Nicklis noted the high deductible health plan for temporary employees which will undergo annual enrollment into November. University administrators have been adamant that increases in costs will not be passed on to these employees.
The Chair noted the need for discussion of the Student Stores issue. He said that it is vital for the Forum to investigate what has happened in order to represent staff employees properly. He noted that Forum delegates will meet with Vice Chancellor for Finance and Administration Matt Fajack and Associate Vice Chancellor Brad Ives to discuss this question in more detail. He thought that the Administration had not explained where the problem is exactly. He did not think that the $3 million Follett has mentioned in its unsolicited proposal was guaranteed.
The Chair introduced Assistant Director for Policy Analysis for Scholarships and Student Aid Eric Johnson to discuss financial aid policies related to the Student Stores matter. Johnson said that Student Stores’ annual contribution of $400,000 makes up an unrestricted and flexible part of Student Aid’s $75 million budget. He also noted that Student Stores employs many scholarship students on payroll, paying $8.75 an hour. He said that Student Aid wishes to acknowledge its appreciation for this support.
Johnson noted that it is becoming more difficult for Scholarships and Student Aid to fund its commitments to need-blind aid meeting students’ full need. He said that the University normally provides 70-75% of its aid through grants, a very generous program. He noted that the demonstrated need has increased among UNC students, from 37% to 43%. He noted that sustained tuition increases have undergirded this financial need. The University has been very supportive in committing tens of millions of dollars to provide need-blind aid. He said that it is definitely true that the University is hunting for new sources for need-based student aid.

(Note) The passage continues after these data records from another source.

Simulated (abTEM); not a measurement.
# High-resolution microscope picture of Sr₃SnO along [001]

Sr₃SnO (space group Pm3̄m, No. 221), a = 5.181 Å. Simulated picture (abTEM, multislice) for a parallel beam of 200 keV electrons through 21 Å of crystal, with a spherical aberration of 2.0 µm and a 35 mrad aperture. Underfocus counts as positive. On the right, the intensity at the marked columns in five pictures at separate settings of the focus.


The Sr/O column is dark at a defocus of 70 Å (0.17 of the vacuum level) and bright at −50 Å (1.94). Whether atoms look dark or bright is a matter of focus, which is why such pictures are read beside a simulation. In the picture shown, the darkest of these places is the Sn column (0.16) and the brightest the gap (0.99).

Katie Turner asked about private contributions in this area. Johnson said that these contributions have increased but are less than 6% of need. He confirmed that this total included the University’s capital campaign. He said that the University has kept its focus on need-based aid over merit-based aid to secure the best possible class of students. Kelli Raker asked about changes to the FAFSA forms and their relations to the need-based aid effort. Johnson said that there have been increases in year by year costs. In addition, 13% of all UNC undergraduates are Carolina Covenant Scholars, entitling them to graduate debt-free. He noted that 20% of the University is Pell Scholarship eligible, a good number for a University of this size.
The Chair asked that the Forum approve a proclamation concerning privatization at the University to follow what had been approved by the Forum 20 years ago. He said that reaffirming the Forum’s formal stance would provide a context for discussion with Administration officials. He asked that the Forum consider this question before considering resolution 15-04 on the Student Stores question. Clare Counihan asked the Forum to consider whether it opposes privatization altogether or only in certain circumstances.
Katie Turner asked if the proclamation is addressed in the Forum Bylaws. The Chair said that the proclamation is not addressed but is available to the Forum. He said that the proclamation would put forth the conditions under which privatization would be acceptable to the Forum. Turner asked that the words “rather than ideology” be struck from the proclamation. The Chair agreed to this friendly amendment. Ben Triplett voiced concern that the proclamation would affect discussions with the Administration in a negative way. Turner moved to close discussion, which was approved with two against. The motion to adopt the proclamation was made by Katie Turner and seconded by Jackie Overton. Twenty-two delegates voted in favor, with two opposing and two abstaining. The motion was approved.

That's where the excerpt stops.